Sneaky Email Marketing Tactic to Increase Open Rates?
I found this email in my inbox today. As a marketer I pay attention to how companies market to me. It's very interesting to look at an email from the consumer and producer's point of view.
Check this out, an email I received from the ProBlogger folks. Great people and I hope to meet Darren sometime.
While they probably didn't mean to be sneaky and didn't even realize about this thing that is happening in the screenshot, what if they did.
I think it would be an interesting experiment to email your list and deliberately cross the size limit for the message at which point it gets the "Message clipped" alert and link.
Now most people if you search "message clipped" and Gmail are actually trying to prevent this from happening when they notice it.
They go through great lenghts and efforts to reduce the size of the email to under 102kb --that's when Gmail decides to clip a message and give you that link.
I think we should test this and see if more people open the messages when Gmail clips them vs when they don't. After all, if you have to click on a link to view the entire message, you're more likely to read it and maybe even follow through to a link.

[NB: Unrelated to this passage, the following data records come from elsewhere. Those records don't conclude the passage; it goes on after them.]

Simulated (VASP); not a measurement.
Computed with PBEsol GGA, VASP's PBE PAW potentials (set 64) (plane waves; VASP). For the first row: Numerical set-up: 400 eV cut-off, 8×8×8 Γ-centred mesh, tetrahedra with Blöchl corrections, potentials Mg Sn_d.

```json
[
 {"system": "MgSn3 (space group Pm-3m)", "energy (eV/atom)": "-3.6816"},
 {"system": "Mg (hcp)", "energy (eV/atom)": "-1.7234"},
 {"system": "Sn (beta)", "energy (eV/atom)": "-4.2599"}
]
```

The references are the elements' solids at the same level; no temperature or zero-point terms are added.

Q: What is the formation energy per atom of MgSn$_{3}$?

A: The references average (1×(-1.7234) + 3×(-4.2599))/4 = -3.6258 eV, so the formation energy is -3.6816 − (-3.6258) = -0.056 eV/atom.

The click to "view entire message" link denotes one of those micro-commitments that move a prospect closer to being a customer, the same micro-commitments that move subscribers and casual readers into fans.
In my case. I wanted to know. When Gmail clips a message, I don't get to read the intro, the heading, that little preview line you usually see does not get shown so I'm forced to trust the email subject line only and commit to at least opening up that message.
That could make a huge difference in your opening rates. But be warned... this will probably only work with lists that have at least some traction already and where the members have subscribed with a double opt-in method. Try at your own risk!
But on a side note... If you aren't doing email marketing then you're missing out. Email is still the most "sticky," influential and prevalent form of communication online.
You can try Aweber for free right here. The choice for email marketers and the best for your business.
The older generations consider email "too informal" while the younger generations consider it a little too formal. Either way, it doesn't matter because from the youngest to the oldest, have email and they check it once every few days if not several times each day.